“You Complete Me” and Other Lies I Tell Myself

Today I was miserable.  I slept deeply last night thanks to modern chemistry, but I slept very long and it was not terribly restful.

As I was laying in bed trying to just rest a thought crossed my mind: “if only I had someone to do things for for, I wouldn’t be so empty inside”.

Did that come from inside my head?  Mine?  Ms Spokesmodel for Independence since October 2012?

Yep.  It did.  It came from inside my head.  Which means I have a problem.  Well, I still have a problem.  Because this is an old problem for me: I jam whatever else I can in that empty space except what actually belongs in there.
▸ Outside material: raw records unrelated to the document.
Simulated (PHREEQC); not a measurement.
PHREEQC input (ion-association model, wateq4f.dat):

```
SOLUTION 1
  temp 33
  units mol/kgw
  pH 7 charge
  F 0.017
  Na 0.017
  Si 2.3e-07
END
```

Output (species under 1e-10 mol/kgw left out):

I knew I had this hole, and I know I’m the only thing that can fill it.  But I’m afraid I’m going to stuff that hole with something else but me.  Why?  It’ll hurt less than filling it properly.  It’s easy for me to serve others.  I’ve been conditioned to do so since before I have memories to say for sure.  So I serve.  My religion at that point even reflected that.  I was encouraged to serve selflessly.  While I still think that’s a good idea in moderation, I never got the memo about taking care of oneself and how that’s essential.

In spite of this early conditioning I now know that I am the first one I need to serve.  I cannot pour from an empty cup, after all.  But I have been more comfortable trying to serve others than filling my own cup.  Or learning to fill my own cup.  There, that’s more accurate.  I’m still learning how to fill my own cup.

That’s where the lie of the other half comes in.  The mind abhors a vacuum, and will stuff anything at all in it.  Because my “cup” is empty, I need to fill it.  And the easy way is to fill it with another.  I did it when I was married.  In fact, that may be a reason I did marry.  It gave me purpose.  It gave me direction.  I was an empty cup, starving, and I filled myself with a husband.  With domestic responsibilities.  With his expectations of me. With dreams of a family of my own.  It was easier than filling the void with myself.  I was no one special, no one at all.  How did I deserve to have my own life?

I’m learning that I was wrong.  Very much wrong.  I was, and am, a decent and good person.  I do deserve my own life!  And say I wasn’t.  Say I was the shittiest person that ever lived. I still deserve my own life because everyone does.

Now that I’ve gotten this off my shoulders and out of my mind, I can keep on learning to fill myself with myself.  And maybe do it better than before.